With rare exceptions, a comp bandit is deluding himself if he thinks he is educating me on price. I already know what my items are worth, which is how I priced them—and I price everything I put on my table. For a dealer, value has two components, and the comp bandits typically do not consider both. They usually fixate on the retail (book) value but neglect desirability. A high demand card is worth more to me than a low demand one, even if the retail value is the same on the two, so I will give the walk-up more value in trade than I might otherwise. The buzzword for a well-run card business is “turnover.” Turnover, turnover, turnover! I want my cash out and moving on to the next deal, or available to buy my kid the GI Joe with the Kung Fu Grip for Christmas, as fast as possible. The longer an item sits in my case, the greater my motivation to sell (unless it is appreciating rapidly or I am invested in it based on other events and don’t care to move it except at a premium, but that is another column), and I will not trade it for something less liquid. A few examples:
The retail value on a 1976 Topps common may be $2 but it is a low demand card that will take a long time to sell at retail if it sells at all. The retail value of a PSA 7 1976 Topps Hank Aaron is about $80, but it is a high demand card that will sell readily, especially if I shave a bit off the price at a show. Given that reality, there is no way that I will trade you the Aaron for 40 of your commons, even if the retail values are similar. I might trade you the Aaron for 400 of your commons on the thought that it is worth the time and effort to price, list and carry $800 of retail value. I still must sell it all but I can risk grinding out a profit over time. The way it usually works is that there is an initial burst of activity (which I hope pays back the cost of the deal) and then a few sales a week trickle in as people build their sets. After I get my cash out with a decent profit, I will likely blow out the balance to finish the cash flow and create space for more inventory.

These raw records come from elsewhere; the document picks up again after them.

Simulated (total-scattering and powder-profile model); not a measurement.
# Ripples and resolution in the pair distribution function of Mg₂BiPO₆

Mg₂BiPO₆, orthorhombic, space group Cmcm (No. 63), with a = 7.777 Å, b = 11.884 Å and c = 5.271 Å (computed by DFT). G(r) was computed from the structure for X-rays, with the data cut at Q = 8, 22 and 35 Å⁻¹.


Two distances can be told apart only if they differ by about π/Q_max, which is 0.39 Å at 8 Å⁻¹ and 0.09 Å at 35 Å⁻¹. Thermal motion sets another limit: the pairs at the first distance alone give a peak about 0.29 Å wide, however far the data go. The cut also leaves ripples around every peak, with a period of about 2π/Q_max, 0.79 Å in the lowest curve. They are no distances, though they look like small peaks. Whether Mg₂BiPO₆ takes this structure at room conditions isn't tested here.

At one show, I had a valuable but low demand regional card in my showcase. I’d had it for a while and had not been able to sell it. I was motivated to move it out. A customer wanted it and asked if I could trade. Sure, whaddayagot? He pulled out a handful of mainstream Topps and Bowman cards of bigger names that were worth about what I had priced the regional card at. I made the deal for straight-up retail value. Why? Because the regional was dead inventory, a niche item that I’d carried through multiple shows. I needed to cash it out, and the mainstream Topps and Bowman cards were readily sold, especially if I could negotiate, which I could with the margins I was working with. I flipped the cards I picked up in the trade at that same show for a modest profit, and he got to fill in a piece of a tough set. Win-Win.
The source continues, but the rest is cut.